It’s the final day of the 2015 Tour de France and it looks like Christopher Froome is going to mount the podium for the second time in his career. Only two other riders from the British Isles have won the Tour de France: Stephen Roche (Ireland) in 1987, and Bradley Wiggins (UK) in 2012. The Tour has long been dominated by an impressive and intimidating field of Europeans, with riders from France, Italy, Belgium, Luxembourg, and Spain taking the bulk of the wins since the first Tour in 1903. From wherever they hail, Tour de France winners scare me like no other professional athlete.
Even non-professional serious cyclists are intimidating, and they seem to know this. Many bike shops, in my experience, are staffed by snooty, hip, casually abrasive tyrants. If you happen to innocently wander in without displaying the plumage and markings of a grim, suffering velophile fresh off a century ride, you’ll be treated about as well as Rosa Parks asking a member of the Ku Klux Klan for his seat on the bus.
Maybe I’m exaggerating, but most casual cyclists will have at least one bike store experience that made them consider trading in their bike for a suicide note. If it happens more than once, you tend to get a little defensive whenever you cross the threshold of a bike shop, especially if you’re in a particularly hip part of a very serious cycling town.

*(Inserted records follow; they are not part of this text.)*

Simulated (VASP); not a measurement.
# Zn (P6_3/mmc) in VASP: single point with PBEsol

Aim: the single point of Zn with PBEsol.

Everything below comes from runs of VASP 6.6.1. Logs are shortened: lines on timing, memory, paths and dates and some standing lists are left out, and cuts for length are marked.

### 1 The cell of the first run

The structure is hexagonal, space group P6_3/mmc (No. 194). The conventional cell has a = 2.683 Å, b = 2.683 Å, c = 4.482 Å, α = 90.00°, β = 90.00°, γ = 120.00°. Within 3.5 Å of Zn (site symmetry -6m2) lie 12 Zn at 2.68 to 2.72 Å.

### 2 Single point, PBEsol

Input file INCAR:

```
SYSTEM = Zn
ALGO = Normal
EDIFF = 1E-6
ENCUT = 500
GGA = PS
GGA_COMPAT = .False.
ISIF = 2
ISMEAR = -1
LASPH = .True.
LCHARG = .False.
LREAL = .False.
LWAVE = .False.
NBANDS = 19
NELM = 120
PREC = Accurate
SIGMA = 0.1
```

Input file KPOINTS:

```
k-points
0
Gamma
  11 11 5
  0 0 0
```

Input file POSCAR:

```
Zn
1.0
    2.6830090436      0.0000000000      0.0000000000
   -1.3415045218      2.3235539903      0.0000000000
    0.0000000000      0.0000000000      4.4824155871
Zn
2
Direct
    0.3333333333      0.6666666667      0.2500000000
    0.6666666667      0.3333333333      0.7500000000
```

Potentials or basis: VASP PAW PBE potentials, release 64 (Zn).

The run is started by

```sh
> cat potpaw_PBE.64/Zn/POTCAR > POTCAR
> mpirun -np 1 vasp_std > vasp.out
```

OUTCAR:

May 2015, Portland, Oregon
You can’t go to Portland without visiting Powell’s Bookstore. It’s a full city block of books, new and used, of every variety you can imagine. It isn’t just a bookstore, it’s an obsessive-compulsive disorder. It’s a biblioverse of epic proportions. It’s spectacular. Even so, the cycling section of the store is a little disappointing, especially for a town so committed to the bicycle as Portland.
I was looking for a good book about the Tour de France, and I was a little perturbed that the overwhelming majority of Tour titles were about the Lance Armstrong scandal. It seemed like every other book about cycling was about the ‘Armstrong Lie’. Eventually I found one that seemed like an interesting read. Slaying The Badger is the story of the 1986 Tour de France in which Greg Lemond beats teammate and five-time Tour winner Bernard Hinault, aka The Badger. I’d never heard of the book and was only vaguely aware of Greg Lemond in the context of the Armstrong affair as he was one of the many people smeared by Lance in his savage pursuit of glory. I’d never even heard of Bernard Hinault, nor his well-known animal alias. Since then I’ve read much on the subject of the Tour, and am quite familiar with the big names of the sport, but just a few months ago my grasp on the subject and its lexicon was pretty fragile.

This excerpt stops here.